Christopher lacrosse program on the rise

The Cougars are having their best season in program history. Photo by Robert Eliason.

The Christopher High lacrosse team is in the midst of having its best season in program history. Coach Mike Henry has helped build a foundation that seemingly is set up for long-term success. The Cougars entered the week 8-2 overall and 6-1 in the Mission Trail League, with the only losses coming to perennial powers Leland and Palma.

Tyler Elia, a playmaking midfielder who is just one of three seniors on the team, said this has easily been the most enjoyable season he’s had in his three seasons playing for the squad.

“It’s always been fun since I started playing my sophomore year, but when you win like this, it makes it that much more exciting,” said Elia, who entered the week with 16 goals and seven assists. “Everything is coming together this year because this is the first year where we’ve had a lot of kids who have played for multiple years on the team. As a group, we’ve developed a skill level we’ve never had before.”

How big is lacrosse at Christopher, and by extension, in the South Valley? This is the first season in which Henry had to make cuts to both the varsity and junior varsity teams. The school had 64 athletes sign up, but Henry can only carry approximately 26 players on each squad.

In addition to club lacrosse programs like the South County Outlaws—which Henry co-founded—he credited Christopher’s other coaches for cross-promoting and encouraging them to try lacrosse if they’re not doing anything else.

“We’ve had a lot of help; for instance, the football coaches will say, ‘Hey, go play lacrosse in the spring time, and a lot of baseball kids will come over and play lacrosse,” Henry said.

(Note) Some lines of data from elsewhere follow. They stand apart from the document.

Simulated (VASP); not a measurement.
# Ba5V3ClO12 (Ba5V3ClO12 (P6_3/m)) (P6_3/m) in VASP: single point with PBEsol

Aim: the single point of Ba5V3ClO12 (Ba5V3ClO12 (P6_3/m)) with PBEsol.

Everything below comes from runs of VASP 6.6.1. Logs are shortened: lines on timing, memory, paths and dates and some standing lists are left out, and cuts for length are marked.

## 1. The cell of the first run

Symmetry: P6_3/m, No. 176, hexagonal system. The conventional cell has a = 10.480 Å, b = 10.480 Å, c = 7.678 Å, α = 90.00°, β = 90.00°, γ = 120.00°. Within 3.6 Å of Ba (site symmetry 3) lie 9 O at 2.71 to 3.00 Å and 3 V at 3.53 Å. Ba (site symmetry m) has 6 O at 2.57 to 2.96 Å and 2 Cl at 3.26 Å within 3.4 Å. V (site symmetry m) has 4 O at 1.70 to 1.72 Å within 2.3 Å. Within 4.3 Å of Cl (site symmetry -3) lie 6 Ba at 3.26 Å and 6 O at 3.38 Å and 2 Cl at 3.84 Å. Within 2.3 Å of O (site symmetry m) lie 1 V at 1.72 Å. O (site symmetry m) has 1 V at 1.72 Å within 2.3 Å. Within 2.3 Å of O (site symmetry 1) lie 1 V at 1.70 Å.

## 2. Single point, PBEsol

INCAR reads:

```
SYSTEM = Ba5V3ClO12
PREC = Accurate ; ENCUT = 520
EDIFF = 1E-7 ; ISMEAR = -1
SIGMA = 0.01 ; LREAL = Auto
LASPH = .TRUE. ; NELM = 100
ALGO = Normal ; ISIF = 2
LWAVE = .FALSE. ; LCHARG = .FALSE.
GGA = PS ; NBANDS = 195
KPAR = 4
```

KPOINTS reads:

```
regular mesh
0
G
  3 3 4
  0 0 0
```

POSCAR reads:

The Cougars have several standouts, including a terrific trio of attackmen in Nick McCabe, Red Diokno and Chris Gorgulho, goalie Zac Buessing and defender Jacob Guerriera. Diokno, Gorgulho and McCabe have combined for an astounding 51 goals.

“They’ve put up some of the best numbers I’ve seen,” Henry said. “They’re really tearing it up, and they’re the strongest part of our team.”

Buessing has 75 saves, and Guerriera has won 22 ground balls and scored five goals, the latter an impressive number considering he’s a defenseman.

“Jacob is someone to come out and watch,” Henry said. “He’s a short, stocky kid who runs all over the field and does everything. He’s a ground ball master and can score, which is pretty rare to see a defensive player coming on the offensive side of the field and making things happen.”

With the exception of a 12-3 loss to Palma, the Cougars have been in every match this season.

“There is not a match where we were really 100 percent outplayed,” Henry said.

The 6-foot-2, 170-pound Elia is no different than any of his teammates in that he grew up playing other sports. However, the sport he did grow up playing and still plays—ice hockey—made his transition to lacrosse an almost natural one.

“Because of everything I’ve learned in hockey, I was able to pick up the stick skills really easy,” he said. “ I felt really confident with a lacrosse stick in my hands.”

However, it wasn’t until this season when Elia felt fully confident on the field.

“Last year I was always afraid to shoot, so I ended up passing it a lot,” he said. “This year when I see a shot, I’m going to take it. It’s worked out pretty well so far.”

In addition to his ability to shoot from long range, Elia possesses speed and plays rock-solid defense. Another aspect in which ice hockey and lacrosse are similar lies in the physical nature of the sports. Players check each other regularly, which Elia welcomes.

“I’m definitely comfortable with the physicality of the sport,” he said. “Almost everything about hockey has transferred over really well to lacrosse.”

Elia is coming off his best game of the season, a five-goal performance in a 16-3 win over Watsonville on April 11.

“It was one of those games where everything was working,” he said.

Christopher’s future looks bright, as the majority of the staring lineup features sophomores and juniors. Henry plans on developing players and knows more boys in the South Valley area will start playing lacrosse at a younger age, just like they do back on the East Coast. Henry, who is from the northern Virginia area near Washington D.C., feels it’s only a matter of time before all of the high schools in the area—San Benito High is the only other school with a lacrosse program spanning the Morgan Hill, Gilroy and Hollister area—field a lacrosse program.

The sport has already zoomed in popularity at Christopher, with the results serving as proof.

“It’s all about developing freshmen into top-tier players by the time they’re juniors and seniors,” Henry said. “My high school was always ranked in the top 20 in the (D.C.) area. It’s a place where people grow up playing lacrosse. We’re just trying to do that here.”